Lovely Sunday yesterday. Our two closest friends came for lunch, and the Spanish family, with the lovely Mia as the centre of attraction . . . as you are when you’re three months old. Made me forget all about the relentless soap opera that is British politics, and even ignore Man U’s failure to take advantage of the short-comings of their main rivals. It’s good to be reminded of the things that are truly important in life.
Okay, two days off, now back to work. Big edit looming on Primavera 3, polishing, improving, expanding where necessary and locating and removing dead chauffeurs. Once that’s done, I’ll . . . take another couple of days off.

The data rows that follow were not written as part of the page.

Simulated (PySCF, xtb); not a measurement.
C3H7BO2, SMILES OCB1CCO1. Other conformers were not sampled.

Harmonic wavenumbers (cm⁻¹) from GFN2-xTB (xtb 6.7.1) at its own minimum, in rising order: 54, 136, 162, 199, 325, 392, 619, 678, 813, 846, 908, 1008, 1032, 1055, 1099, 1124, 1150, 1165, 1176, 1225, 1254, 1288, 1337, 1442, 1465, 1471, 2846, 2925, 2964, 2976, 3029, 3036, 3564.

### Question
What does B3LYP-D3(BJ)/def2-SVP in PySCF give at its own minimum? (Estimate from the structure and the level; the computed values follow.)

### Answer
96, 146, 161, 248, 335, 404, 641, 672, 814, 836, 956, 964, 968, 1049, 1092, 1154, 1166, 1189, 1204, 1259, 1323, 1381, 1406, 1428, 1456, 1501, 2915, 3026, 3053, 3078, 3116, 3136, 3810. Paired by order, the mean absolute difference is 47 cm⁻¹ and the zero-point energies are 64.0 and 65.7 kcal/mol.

What’s that you say? ‘…creepy Ed Miliband, … has the look of a perverted vampire’ Perhaps that is taking it a little far. There is no reason to assert that Ed is perverted in any way, Mary. His party is, yes, in electing him to lead it after he wrote its last, disastrous, manifesto, but that needn’t apply to him. Creepy? Again, no evidence, although his apparent lack of commitment to the family unit, as witness his readiness to shaft his older brother, and some other stuff that’s in the Telegraph this morning might strike some people as having a little of the weasel in it. Vampire? We won’t really know that until he smiles properly.
Six matches gone, Motherwell have won all their away games and none at home. Funny how, every time Hearts lose at Tynecastle it’s always the referee’s fault.
The bookies got it right, then. Too bad for the Labour Party that it’s got it wrong; it’s now led by someone who wasn’t the first choice of either the Parliamentary party or the membership at large.